Britain: Not Only Two-Tier Policing, But a Police State to Boot
Britain's proud tradition of policing by consent is fraying badly. Recent incidents reveal a troubling pattern: not merely the much-discussed "two-tier policing" that appears to treat different groups unequally, but something deeper and more disturbing, the steady emergence of a police state mentality where officers are deployed to intimidate critics, manage public opinion, and prioritise political sensitivities over straightforward justice.
Consider the case of Alastair Hilton in Chiswick, west London. After successfully campaigning alongside locals to prevent a Labour-run council from banning outdoor drinking at three popular riverside pubs, Hilton took to social media to criticise a local Green councillor he believed had lodged the original complaint. What followed was extraordinary. Two Metropolitan Police officers tracked him down to a pub where he was having a quiet drink, pulled him outside, and subjected him to a lengthy warning about his tweets. They admitted he had committed no crime, yet read him the relevant legislation under which he could be arrested if he crossed an undefined line. The message was clear: be careful what you say about elected officials. Hilton, understandably furious, pointed out the bitter irony; weeks earlier, police had allegedly refused to attend his daughter's home after an attempted burglary while she slept, yet they had resources to hunt him down over online comments.

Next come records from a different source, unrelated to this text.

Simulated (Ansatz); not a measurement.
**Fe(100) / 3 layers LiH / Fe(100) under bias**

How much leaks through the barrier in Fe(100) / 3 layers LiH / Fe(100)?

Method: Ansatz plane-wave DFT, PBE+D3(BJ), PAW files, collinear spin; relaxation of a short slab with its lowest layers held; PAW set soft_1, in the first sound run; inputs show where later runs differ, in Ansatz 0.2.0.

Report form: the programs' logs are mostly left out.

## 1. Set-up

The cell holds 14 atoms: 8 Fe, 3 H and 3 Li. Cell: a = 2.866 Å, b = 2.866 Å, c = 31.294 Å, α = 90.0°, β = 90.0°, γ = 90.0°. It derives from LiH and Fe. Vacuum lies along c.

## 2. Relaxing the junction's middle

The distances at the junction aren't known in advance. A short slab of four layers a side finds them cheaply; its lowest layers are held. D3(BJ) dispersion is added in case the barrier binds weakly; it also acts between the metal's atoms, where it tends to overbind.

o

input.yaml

This is not keeping the peace. It is using police resources to chill free speech and protect politicians from scrutiny. James May, the Top Gear presenter, captured the public mood when he sarcastically wished Hilton well in the "gulag." The Free Speech Union rightly condemned the episode as police appearing more interested in online disputes than real crime. In a free country, criticising a councillor's actions on planning or licensing should never result in uniformed officers turning up to deliver veiled threats.
At the same time, another incident in Birmingham has fuelled the two-tier policing debate. Footage widely shared on social media shows a white man, Cody Harper, being assaulted by a group of black men. Pushed to the ground and seemingly attacked, Harper reacts when a police officer intervenes, swinging his arm and striking her. The result? Harper is arrested and charged with assaulting a police officer, while the original assailants appear to have walked away. Reform UK's Robert Jenrick and many others have demanded the full context, questioning why the victim of the initial violence was the one detained. West Midlands Police's statement focused narrowly on the punch to the officer, doing little to dispel the impression of selective enforcement.
Taken together, these cases paint a worrying picture. On one hand, police show remarkable diligence in pursuing a man for criticising a Green councillor's alleged role in a pub licensing dispute. On the other, they seem slower or more hesitant when dealing with street disorder involving certain racial demographics. The public is not imagining the disparity. Trust in policing depends on the perception, and reality, of impartiality. When that erodes, whether through political pressure, training priorities, or fear of "community tensions," the foundations of consent crumble.
Britain has long prided itself on a bobby on the beat who knows his patch and applies the law evenly. That image feels increasingly outdated. Instead, we see officers acting as political enforcers, monitoring tweets, visiting pubs to issue warnings, and making arrests that reinforce suspicions of unequal treatment. The Crime and Policing Act and other expanding speech-related powers give authorities broad tools that are too easily turned against ordinary citizens expressing frustration with local decisions or defending themselves.
This is not sustainable. A country that lectures the world about democracy and liberty cannot afford to have its police force perceived as the enforcement arm of political correctness or local power structures. Real policing means prioritising burglary, assault, and public disorder over hurt feelings on social media. It means applying the same standards regardless of the colour of the skin involved in a fight or the political stripe of the person being criticised.
The British people have shown remarkable patience, but that patience is not infinite. When everyday citizens feel the police are no longer on their side, when criticising a councillor brings a knock-on effect and being assaulted does not, something fundamental has gone wrong. Restoring impartial, robust, and apolitical policing is not optional. It is essential if Britain is to remain a free society rather than one where the state, through its constables, decides whose voice matters and whose grievances will be heard. The alternative is not just two-tier justice, but the quiet arrival of something far darker: a police state wearing the familiar uniform of the bobby on the beat.